In pulpitcentric preaching, we learned how to exegete words. EPIC preaching exegetes images. To be “stewards of the mystery,” EPIC preachers are first stewards of metaphor. The Bible “thinks” not in propositions and points, but in images, metaphors, narratives, symbols, and so on. Poetry is more the language of biblical faith than prose or philosophy. Thus preachers must take up the poet’s tools… image and imagination, metaphor and story, and metaphor-stories known as parables. Homiletics professor Barbara Brown Taylor said, “The church’s central task is an imaginative one. By that I do not mean a fanciful or fictional task, but one in which the human capacity to imagine-to form mental pictures of the self, the neighbor, the world, the future, to envision new realities-is both engaged and transformed.”

What EPIC preachers look for in a text is less the “main principle” or the “key idea” or the “big point” and more the “master metaphor,” the leading or controlling metaphor that reframes the conversation or concept. This metaphor can be a character, a key moment in the story, even a word that functions as an image. Metaphor is not simply an adornment to critical insight, but a method of perception in itself. Metaphors are not the sermon’s seasoning; they’re the very meat of the sermon itself.

It’s not that homileticians haven’t appreciated the fact that we live in a visual culture that prefers images to words. After all, advertisers spend billions of dollars a year not to bombard us words, but to surround us with images. But our solution has been for preachers to use “charts” and “graphs” and PowerPoint, where the power is still in the point and not the image. When images are used, especially by the two groups that have the most problem with metaphors (fundamentalists and higher-critics), they’re used to get to points and propositions. They break the text down into a thousand parts and microscope each piece rather than see it whole. The images are thus “hijacked” as a means to an end, not the end themselves. However, Christianity begins and ends in an image: Jesus is the image of God. In Christianity, image is everything.

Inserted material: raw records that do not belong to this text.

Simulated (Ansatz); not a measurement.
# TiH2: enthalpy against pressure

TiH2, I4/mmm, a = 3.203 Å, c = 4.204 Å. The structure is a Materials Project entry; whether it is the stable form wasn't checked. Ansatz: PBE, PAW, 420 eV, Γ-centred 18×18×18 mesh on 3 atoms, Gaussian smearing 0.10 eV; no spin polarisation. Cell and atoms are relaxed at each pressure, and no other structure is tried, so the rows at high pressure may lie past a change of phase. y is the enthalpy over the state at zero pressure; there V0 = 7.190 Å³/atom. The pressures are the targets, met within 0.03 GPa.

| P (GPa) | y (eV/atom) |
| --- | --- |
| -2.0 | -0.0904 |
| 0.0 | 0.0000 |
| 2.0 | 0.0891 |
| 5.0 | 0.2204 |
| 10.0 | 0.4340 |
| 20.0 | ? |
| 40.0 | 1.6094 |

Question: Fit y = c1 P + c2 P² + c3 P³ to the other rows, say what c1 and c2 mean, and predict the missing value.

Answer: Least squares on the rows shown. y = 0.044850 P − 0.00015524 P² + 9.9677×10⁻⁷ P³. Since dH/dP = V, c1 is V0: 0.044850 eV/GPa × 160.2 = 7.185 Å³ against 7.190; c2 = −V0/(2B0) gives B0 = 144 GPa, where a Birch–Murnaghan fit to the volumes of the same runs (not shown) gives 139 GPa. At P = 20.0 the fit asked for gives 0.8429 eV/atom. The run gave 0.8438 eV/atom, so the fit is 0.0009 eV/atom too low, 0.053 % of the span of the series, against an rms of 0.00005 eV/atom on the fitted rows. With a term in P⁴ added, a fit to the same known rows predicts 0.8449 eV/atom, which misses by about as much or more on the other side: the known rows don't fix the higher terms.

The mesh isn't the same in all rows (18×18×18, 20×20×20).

Metaphor is by definition experiential, interactive, and relational. EPIC preaching is at its best when it turns images into props, and when those props become interactive icons that people can take home with them. Jesus was a master at this. In the story of the trap set for him by the Pharisees, the tribute to Caesar, Jesus makes the Pharisees produce a coin with Caesar’s image stamped on it. By producing the coin, Jesus sprung the trap on them. They have already proven that they are willing to employ and deploy an idol, a graven image, which was specifically forbidden by the law. The both/and answer (“Give to Caesar what’s Caesar’s, and give to God what’s God’s”) typifies metaphor’s multiple meanings: Both sides could feel that he was supporting each one of them, while Jesus was telling them both that they were asking the wrong question and pointing them in the right direction.

CONNECTIVE

EPIC preaching is not pulpit oratory, it’s pew connection and interaction. The “command-and-control” model of pulpitcentric preaching is fading, just as “command-and-control” models of informationsharing are fast disappearing. It’s the connections that count. It’s the connected that inherit the kingdom. The greater the number and quality of the connections, the greater the caliber and creativity of discipleship. And worship. That’s why, in many ways, you can’t write an essay on EPIC preaching. Only on EPIC worship. I found this out when I invited cutting-edge preachers from around the globe to address a conference. They wouldn’t come without their worship leaders and other members with whom they connect.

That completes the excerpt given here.